There is no wise man

“For it is written: ‘I will destroy the wisdom of the wise; the intelligence of the intelligent I will frustrate’. Where is the wise person? Where is the teacher of the law? Where is the philosopher of this age? Has not God made foolish the wisdom of the world? For since in the wisdom of God the world through its wisdom did not know him, God was pleased through the foolishness of what was preached to save those who believe”. 1 Corinthians 1:19-21

In this passage of Scripture, the apostle Paul talks about the wisdom of the world and the wisdom of God. He states: “For it is written: ‘I will destroy the wisdom of the wise, and bring to nothing the understanding of the prudent’. Where is the wise? Where is the scribe? Where is the disputer of this age? Has not God made foolish the wisdom of this world? For since, in the wisdom of God, the world through wisdom did not know God, it pleased God through the foolishness of the message preached to save those who believe. The quotation in this Scripture is drawn from Isaiah 29:14. The apostle Paul shows that in spiritual matters, God opposes the wisdom of man. He will destroy the wisdom of the wise, not bow down before it. By asking: “Where is the wise?” Paul says in light of what God says in Isaiah 29:14, now where is your ‘wise’ man? Where is your scribe? Where is your disputer of this age? God has made them all foolish through His wisdom. He has destroyed the wisdom of the wise, just as He said He would. The disputer of this age was the man who wanted to dispute every issue and solve it by human reason.

The point is plain that there is no wise man, no scribe, and no debater who can do what Jesus Christ has done. The world through wisdom did not know God. Beloved, there is a constant tendency to think that the smartest and wisest humans will know the most about God. But God cannot be found through human wisdom, but only through the message of the cross. The pursuit of human wisdom may bring an earthly contentment or happiness (though this is rare), but in itself, it can never bring the true knowledge of the true God.

It is significant that often the most educated people have the least regard for God. This is not always the case; some of the most brilliant men of history have been Christians (such as Isaac Newton). But largely, the “smarter” one sees himself, the less regard he has for God. Human “wisdom” is constantly rejecting God and opposing Him, and ultimately showing itself foolish and perishing in doing so.

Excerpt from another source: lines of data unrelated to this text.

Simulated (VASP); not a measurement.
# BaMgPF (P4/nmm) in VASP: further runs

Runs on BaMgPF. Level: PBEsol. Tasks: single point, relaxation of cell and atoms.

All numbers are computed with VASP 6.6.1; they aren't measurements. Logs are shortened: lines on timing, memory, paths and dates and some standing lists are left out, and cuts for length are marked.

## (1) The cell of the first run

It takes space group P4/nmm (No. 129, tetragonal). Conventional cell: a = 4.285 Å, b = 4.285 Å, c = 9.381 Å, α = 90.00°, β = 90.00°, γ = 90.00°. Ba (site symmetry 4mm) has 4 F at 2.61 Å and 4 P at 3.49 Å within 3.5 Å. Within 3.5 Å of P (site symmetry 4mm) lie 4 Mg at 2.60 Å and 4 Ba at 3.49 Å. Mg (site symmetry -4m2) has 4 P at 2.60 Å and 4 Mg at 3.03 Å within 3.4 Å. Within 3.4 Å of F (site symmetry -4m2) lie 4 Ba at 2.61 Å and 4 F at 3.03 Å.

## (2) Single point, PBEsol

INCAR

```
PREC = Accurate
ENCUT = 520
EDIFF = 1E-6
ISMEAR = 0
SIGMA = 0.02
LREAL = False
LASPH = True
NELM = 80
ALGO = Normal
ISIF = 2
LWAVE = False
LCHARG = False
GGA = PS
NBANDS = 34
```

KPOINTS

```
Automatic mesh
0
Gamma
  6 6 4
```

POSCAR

Through the foolishness of the message is a significant statement because the Corinthians wanted to believe that the gospel itself was a sublime form of wisdom, as the Greeks considered wisdom “sophia”. Paul replies, ‘how foolish can you get? What is there ‘wise’ in the Greek sense of wisdom, about a crucified Messiah?

The phrases foolishness of the message and foolishness of God do not mean Paul actually considered the message and God foolish. He is describing them as they appear to the perishing man, the “wise” man of this age. God’s wisdom is not man’s wisdom multiplied to the highest degree. It is wisdom of a different order altogether. “For My thoughts are not your thoughts, nor are your ways my ways, says the Lord. For as the heavens are higher than the earth, so are My ways higher than your ways, and My thoughts than your thoughts” (Isaiah 55:8-9)

Paul is not condemning all learning or education. He merely says that by themselves they are useless for obtaining spiritual wisdom. It is certain that a blind man is no judge of colours, a deaf man is no judge of sound, and a man who has never been quickened into spiritual life can have no judgment as to spiritual things. Beloved, God takes pleasure in accomplishing our salvation in a way no one would have expected. He is happy to do it in this way, which offends the height of human wisdom.

Verse 19 says: “For it is written: ‘I will destroy the wisdom of the wise; the intelligence of the intelligent I will frustrate. Beloved, verses 19-25 give three reasons for why we cannot trust man’s wisdom:

In this passage of Scripture, verses 19-20 see an account of the finiteness of reason. For it is written:

Paul appeals to Scripture by quoting Isaiah to prove that man’s wisdom or reason cannot be trusted (Isaiah 29:14). At the time Sennacherib, the Assyrian king, threatened Judah with an invasion, Isaiah declared that deliverance would come by God, not alliance with pagan Egypt. Assyria had already conquered the northern kingdom and Syria. Judah was tottering and about to fall to the Assyrians. The reasoning of the politicians of Isaiah’s day was to form an alliance with Egypt rather than trust God.

“I will destroy the wisdom of the wise” signifies that God will overthrow human-centred wisdom. God does not depend on human ingenuity. Political brain trusts are not adequate to do God’s work. “And bring to nothing the understanding of the prudent”. Beloved, wisdom” is a more general term for applying knowledge to experience. “Prudent” is a special application of wisdom or adjustment to particular cases. “Prudent” means to bring together and denotes the ability to bring the parts to a whole, hence, comprehension or insight. God does not need man’s finite comprehension.

The words “bring to nothing” mean to set aside, reject. God brings to nothing those who trust in human ingenuity or political schemes. God sets aside the prudent or the brilliant. Rulers of Israel sought the help of Egypt. This was a rebellion against God’s policy of mutual exclusive truth. We depend on God alone. God delivered Judah without Egypt’s help (Isa 37: 2 Kg 17). The Assyrian army surrounded Jerusalem. Hezekiah prayed about the situation, and God answered by destroying 185,000 Assyrian soldiers in one night (Isaiah 37:36). The principle here is that personal ingenuity without trust in God is autonomy from God.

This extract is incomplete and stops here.